Well, for a couple of reasons. One is we have what I would say is the best Canadian brand in this country, and the paper money, which people grew up with, is part of that brand. The other reason is that we’re basically giving people choice and letting the brand evolve, not getting stuck in the past but not throwing it out either.

So I’m a guy with $3.85 in Canadian Tire ‘Money’ in my sock drawer. Why should I join the new loyalty program?

Well, it allows us to personalize offers for you. If you or your family is really into hockey, we can send you specialized offers to tell you about the newest hockey products. And you don’t have to go into your sock drawer to redeem the points. So it’s easier. And there’s also all sorts of features on the app in terms of keeping track of your purchases, knowing how much Canadian Tire ‘Money’ you’ve collected, and accessing your receipt digitally so you don’t have to go digging it out to make a return.

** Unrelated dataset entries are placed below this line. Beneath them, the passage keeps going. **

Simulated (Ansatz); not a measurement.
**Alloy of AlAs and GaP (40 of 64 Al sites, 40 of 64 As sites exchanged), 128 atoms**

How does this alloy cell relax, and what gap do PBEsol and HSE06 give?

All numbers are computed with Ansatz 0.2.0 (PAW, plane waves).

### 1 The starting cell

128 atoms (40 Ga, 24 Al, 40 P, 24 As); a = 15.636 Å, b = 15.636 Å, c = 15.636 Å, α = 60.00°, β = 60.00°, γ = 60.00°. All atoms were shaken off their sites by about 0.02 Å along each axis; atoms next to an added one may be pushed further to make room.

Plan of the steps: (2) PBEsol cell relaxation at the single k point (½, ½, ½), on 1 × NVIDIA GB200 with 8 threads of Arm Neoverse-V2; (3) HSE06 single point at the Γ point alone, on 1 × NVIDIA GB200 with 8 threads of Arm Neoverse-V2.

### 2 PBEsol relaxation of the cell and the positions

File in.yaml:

Right. As you’ve been making these changes, how has it affected your relationship with the dealers?

The dealers have been great. I mean, to even do pickup in the store was a change in process for the company. We’ve had to invest the time and the money so we can make these sorts of changes. We need to know how many, say, wiper blades are available at the store nearest you. And then the store needs to know you’ve made the order and set it aside to be ready for you to pick it up. It sounds so simple, and it isn’t. But the dealers have been fantastic, actually. They get it. This is the strongest relationship we’ve ever had with our dealers, because we want the same things and because we embrace, at Canadian Tire, the dealer method of business. I mean, one of the reasons we’ve had so much success as a retailer is because we have local dealers who know our customers better than anyone. They’re a competitive advantage.

You say this is the best relationship Canadian Tire has had with its dealers: How did you accomplish it?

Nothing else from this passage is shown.